The Leonardo, a nonprofit organization based in Salt Lake City, came to Davis High School to give the summer school students a chance to do hands-on activities that involved math and science.
Mario Magana and Ian Martin, both junior high school students, used masking tape, aluminum foil and wooden dowels to build a ramp that wrapped from one side of the peg board to the other side where the bucket sat on the ground.
Even though the boys are in different grades and will attend different schools this fall, they are taking a summer geometry class in order to get ahead.
But first the problem was to get that marble to land in the bucket without it touching the floor.
"I think we need to put this here," Mario said as he put a dowel at the top of the bucket as a barrier.
In a nearby classroom, other students were discovering how infrared lights are used every day.
A Wii remote controller was programmed so a computer picked up its infrared light, which measured movements made by students who held the controller.
"Even if you say you don't like science or math, this stuff incorporates it," said Kay Denton, the Workforce Innovations in Regional Economic Development educator facilitator with The Leonardo.
"I did not know how much we use infrared (lights)" said Claire Ashton, who will be a senior at Viewmont High School this August.

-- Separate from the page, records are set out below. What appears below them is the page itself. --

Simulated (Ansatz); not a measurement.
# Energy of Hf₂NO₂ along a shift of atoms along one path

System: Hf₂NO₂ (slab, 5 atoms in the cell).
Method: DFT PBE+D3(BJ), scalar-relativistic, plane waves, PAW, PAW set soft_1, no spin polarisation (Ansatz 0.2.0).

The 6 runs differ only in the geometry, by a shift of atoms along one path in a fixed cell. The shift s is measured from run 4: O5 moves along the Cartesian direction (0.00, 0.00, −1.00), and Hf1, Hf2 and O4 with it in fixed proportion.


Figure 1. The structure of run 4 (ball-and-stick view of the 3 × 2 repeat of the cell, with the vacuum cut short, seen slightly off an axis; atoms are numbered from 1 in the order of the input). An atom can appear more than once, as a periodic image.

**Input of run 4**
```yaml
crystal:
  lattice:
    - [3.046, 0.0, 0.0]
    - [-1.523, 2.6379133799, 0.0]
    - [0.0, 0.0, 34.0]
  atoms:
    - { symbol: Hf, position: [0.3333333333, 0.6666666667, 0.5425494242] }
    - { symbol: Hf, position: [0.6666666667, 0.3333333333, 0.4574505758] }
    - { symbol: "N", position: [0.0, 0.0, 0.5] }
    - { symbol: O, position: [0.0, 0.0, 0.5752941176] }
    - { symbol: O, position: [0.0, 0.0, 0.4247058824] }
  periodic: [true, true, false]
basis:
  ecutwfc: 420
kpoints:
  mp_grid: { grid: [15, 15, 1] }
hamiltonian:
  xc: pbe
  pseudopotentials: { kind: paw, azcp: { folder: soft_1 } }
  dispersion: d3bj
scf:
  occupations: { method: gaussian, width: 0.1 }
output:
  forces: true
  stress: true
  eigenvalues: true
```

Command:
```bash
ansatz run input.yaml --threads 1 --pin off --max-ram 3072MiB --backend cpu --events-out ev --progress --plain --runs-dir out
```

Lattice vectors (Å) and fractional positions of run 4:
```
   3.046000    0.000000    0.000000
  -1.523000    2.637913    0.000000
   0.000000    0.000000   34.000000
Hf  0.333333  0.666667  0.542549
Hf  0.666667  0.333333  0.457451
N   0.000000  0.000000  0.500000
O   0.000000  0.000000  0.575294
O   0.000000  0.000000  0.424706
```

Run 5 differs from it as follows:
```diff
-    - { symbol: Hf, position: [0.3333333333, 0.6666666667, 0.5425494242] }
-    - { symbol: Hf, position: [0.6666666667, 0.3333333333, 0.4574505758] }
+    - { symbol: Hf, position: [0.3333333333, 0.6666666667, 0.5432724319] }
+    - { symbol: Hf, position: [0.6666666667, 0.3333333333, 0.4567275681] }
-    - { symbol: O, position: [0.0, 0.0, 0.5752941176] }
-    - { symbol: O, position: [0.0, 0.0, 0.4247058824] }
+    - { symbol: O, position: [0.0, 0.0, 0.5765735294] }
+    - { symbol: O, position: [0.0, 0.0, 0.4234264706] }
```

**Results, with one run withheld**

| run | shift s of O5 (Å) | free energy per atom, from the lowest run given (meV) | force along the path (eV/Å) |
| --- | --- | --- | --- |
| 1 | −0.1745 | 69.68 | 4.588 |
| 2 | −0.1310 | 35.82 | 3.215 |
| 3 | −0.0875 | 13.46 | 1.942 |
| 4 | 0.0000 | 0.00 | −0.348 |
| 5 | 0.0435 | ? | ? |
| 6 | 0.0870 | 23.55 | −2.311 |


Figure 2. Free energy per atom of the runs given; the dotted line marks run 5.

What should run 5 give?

Heather Chamberlain, one of the USTAR teachers at Davis High School, said having The Leonardo at the school gives students an opportunity to see in action what they are studying seven hours a day for seven weeks.
The Leonardo program has been to 30 schools this year. It plans to open in a permanent location in the Salt Lake City Public Library on April 15, 2011, on Leonardo da Vinci's birthday, Denton said.